Definitions of Multicultural EducationNumerous definitions of multicultural education have been proposed or espoused by scholars, researchers and organizations over the past 30 years. To assist researchers, teachers, educators, and parents in understanding and implementing multicultural education, the National Association for Multicultural Education defines multicultural education below.
Multicultural education is a philosophical concept built on the ideals of freedom, justice, equality, equity, and human dignity as acknowledged in various documents, such as the U.S. Declaration of Independence, constitutions of South Africa and the United States, and the Universal Declaration of Human Rights adopted by the United Nations. It affirms our need to prepare students for their responsibilities in an interdependent world. It recognizes the role schools can play in developing the attitudes and values necessary for a democratic society. It values cultural differences and affirms the pluralism that students, their communities, and teachers reflect. It challenges all forms of discrimination in schools and society through the promotion of democratic principles of social justice.

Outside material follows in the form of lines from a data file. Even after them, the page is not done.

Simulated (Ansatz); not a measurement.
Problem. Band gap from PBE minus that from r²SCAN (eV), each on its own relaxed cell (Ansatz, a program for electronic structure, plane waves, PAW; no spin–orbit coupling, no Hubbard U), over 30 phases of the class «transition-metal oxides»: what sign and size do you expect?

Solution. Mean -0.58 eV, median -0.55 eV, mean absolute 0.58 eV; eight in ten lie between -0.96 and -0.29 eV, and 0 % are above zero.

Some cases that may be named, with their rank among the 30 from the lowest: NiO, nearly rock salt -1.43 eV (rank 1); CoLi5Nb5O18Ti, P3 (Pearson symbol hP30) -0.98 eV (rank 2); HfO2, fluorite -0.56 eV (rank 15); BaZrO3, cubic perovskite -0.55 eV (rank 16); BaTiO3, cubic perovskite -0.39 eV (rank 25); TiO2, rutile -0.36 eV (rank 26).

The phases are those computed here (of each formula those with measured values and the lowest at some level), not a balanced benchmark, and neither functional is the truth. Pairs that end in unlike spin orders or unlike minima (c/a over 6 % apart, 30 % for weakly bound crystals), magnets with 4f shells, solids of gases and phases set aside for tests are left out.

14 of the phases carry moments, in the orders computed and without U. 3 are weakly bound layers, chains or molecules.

Multicultural education is a process that permeates all aspects of school practices, policies and organization as a means to ensure the highest levels of academic achievement for all students. It helps students develop a positive self-concept by providing knowledge about the histories, cultures, and contributions of diverse groups. It prepares all students to work actively toward structural equality in organizations and institutions by providing the knowledge, dispositions, and skills for the redistribution of power and income among diverse groups. Thus, school curriculum must directly address issues of racism, sexism, classism, linguicism, ablism, ageism, heterosexism, religious intolerance, and xenophobia.
Multicultural education advocates the belief that students and their life histories and experiences should be placed at the center of the teaching and learning process and that pedagogy should occur in a context that is familiar to students and that addresses multiple ways of thinking. In addition, teachers and students must critically analyze oppression and power relations in their communities, society and the world.
To accomplish these goals, multicultural education demands a school staff that is culturally competent, and to the greatest extent possible racially, culturally, and linguistically diverse. Staff must be multiculturally literate and capable of including and embracing families and communities to create an environment that is supportive of multiple perspectives, experiences, and democracy. Multicultural education requires comprehensive school reform as multicultural education must pervade all aspects of the school community and organization.
Recognizing that equality and equity are not the same thing, multicultural education attempts to offer all students an equitable educational opportunity, while at the same time, encouraging students to critique society in the interest of social justice.